Section 3.9: Advanced Problems
This section combines all circular motion and gravitation concepts into challenging multi-step problems, including satellites, planetary orbits, and tension forces in curved paths.
Tips for Solving Advanced Problems:
- Always identify forces acting along radial and tangential directions.
- Use centripetal acceleration formulas: \( a_c = \frac{v^2}{r} \).
- Apply Newton’s law of gravitation: \( F = G\frac{m_1 m_2}{r^2} \).
- Check units and convert distances to meters when necessary.
Example 1 — Satellite Speed and Tension
A satellite of mass 500 kg orbits 3 × 10^7 m from Earth's center. Calculate its orbital speed and the gravitational force acting on it.
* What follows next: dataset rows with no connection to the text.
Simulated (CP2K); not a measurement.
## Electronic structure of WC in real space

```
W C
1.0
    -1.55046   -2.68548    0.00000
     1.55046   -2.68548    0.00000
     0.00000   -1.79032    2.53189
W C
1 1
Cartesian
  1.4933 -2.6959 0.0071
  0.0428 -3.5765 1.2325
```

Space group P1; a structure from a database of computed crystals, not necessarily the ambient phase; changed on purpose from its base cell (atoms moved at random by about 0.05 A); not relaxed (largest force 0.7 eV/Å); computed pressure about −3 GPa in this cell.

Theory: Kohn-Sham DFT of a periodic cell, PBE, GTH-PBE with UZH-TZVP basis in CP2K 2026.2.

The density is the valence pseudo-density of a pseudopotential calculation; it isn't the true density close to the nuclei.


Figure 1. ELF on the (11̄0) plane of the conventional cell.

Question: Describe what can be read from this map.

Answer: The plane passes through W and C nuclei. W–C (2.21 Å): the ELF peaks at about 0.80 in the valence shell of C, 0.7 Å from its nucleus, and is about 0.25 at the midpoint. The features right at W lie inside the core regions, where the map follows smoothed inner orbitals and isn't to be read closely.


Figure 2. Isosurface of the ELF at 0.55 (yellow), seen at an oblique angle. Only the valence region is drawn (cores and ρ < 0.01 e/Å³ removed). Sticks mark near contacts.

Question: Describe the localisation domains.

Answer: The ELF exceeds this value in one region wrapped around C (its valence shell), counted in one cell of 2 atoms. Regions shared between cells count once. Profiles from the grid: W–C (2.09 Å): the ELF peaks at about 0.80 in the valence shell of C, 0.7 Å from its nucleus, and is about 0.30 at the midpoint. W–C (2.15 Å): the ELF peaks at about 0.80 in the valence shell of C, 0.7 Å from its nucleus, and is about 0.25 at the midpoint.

Orbital speed: \( v = \sqrt{\frac{GM}{r}} = \sqrt{\frac{6.674\times10^{-11}\cdot5.97\times10^{24}}{3\times10^7}} \approx 3.65 \times 10^3 \text{ m/s} \)
Gravitational force: \( F = \frac{GMm}{r^2} = \frac{6.674\times10^{-11}\cdot5.97\times10^{24}\cdot500}{(3\times10^7)^2} \approx 2.21 \times 10^3 \text{ N} \)
Practice Problems
- A satellite doubles its orbit radius. How does its speed change?
- Calculate the period of a satellite in a 10^7 m orbit.
- Determine tension in a string when a ball moves in vertical circle of radius 2 m at top with speed 4 m/s.
- A satellite in low Earth orbit has mass 1000 kg. Find centripetal acceleration if orbit radius is 6.7 × 10^6 m.
- Compute orbital speed for a geostationary satellite.